Pendle Witch Trials hillside artwork plan rejected

Pendle Hill
Image caption The 1612 installation on Pendle Hill would have been temporary

A plan by tourism chiefs for a huge hillside artwork to mark the 400th anniversary of the Pendle Witch Trials has been rejected by planning bosses.

Pendle Council commissioned Philippe Hanford to dye "1612" in 500ft (150m) by 1,400ft (475m) numerals on the hill.

The Bishop of Burnley who objected to the plan said it was "the right decision" not to celebrate the date.

Mr Hanford said: "I'm at a loss at the decision because it was only temporary and a fitting tribute to the witches."

Landowners around Pendle Hill had approved the artwork but the Barrowford and Western Parishes Committee, who make planning decisions for the area, voted against it at a meeting on Thursday.

'Dark period'

The artist, who is from Pendle, said: "The land art was an exciting and unique way of publicising the year of events being organised to commemorate the 400th anniversary."

"It would have been eye-catching but also thought-provoking to make people think about what happened on that date."

Mr Hanford said he still hopes the 1612 installation will go ahead.

"I am not giving up on the idea. I am in a meeting on Monday with the council's Pendle Witches steering group and I hope we can work out a way of doing it," he said.

The artwork was budgeted to cost £1,500 but he does not think that was the issue.

Mr Handford said: "I would be surprised if it didn't get the go ahead because of that because it's not a lot when you consider how much publicity it would have generated."

The Rt Revd John Goddard said: "It was a wise decision and I hope the council continues to look for other opportunities to celebrate our great area.

"[The Pendle Witch Trials] were a dark period of our history which was a matter of injustice."

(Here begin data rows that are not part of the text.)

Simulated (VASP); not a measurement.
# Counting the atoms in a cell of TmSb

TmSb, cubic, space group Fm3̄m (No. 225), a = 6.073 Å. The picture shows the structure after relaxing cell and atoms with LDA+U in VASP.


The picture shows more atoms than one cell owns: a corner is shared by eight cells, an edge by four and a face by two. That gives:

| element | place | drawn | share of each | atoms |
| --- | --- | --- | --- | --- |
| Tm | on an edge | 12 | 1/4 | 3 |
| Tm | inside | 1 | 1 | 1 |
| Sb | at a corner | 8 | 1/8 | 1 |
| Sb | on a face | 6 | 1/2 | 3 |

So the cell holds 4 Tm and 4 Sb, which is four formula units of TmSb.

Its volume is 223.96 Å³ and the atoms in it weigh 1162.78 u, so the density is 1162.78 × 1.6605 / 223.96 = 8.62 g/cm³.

Brian Cookson, executive director for regeneration at Pendle Council, said there is "plenty to see without the installation" including a new sculpture trail which opens this summer led by Mr Handford and the Pendle Witches Festival with "events from drama to exhibitions, walks and workshops".

The 1612 figures would have been visible for a maximum of three months on the Barley side of Pendle Hill.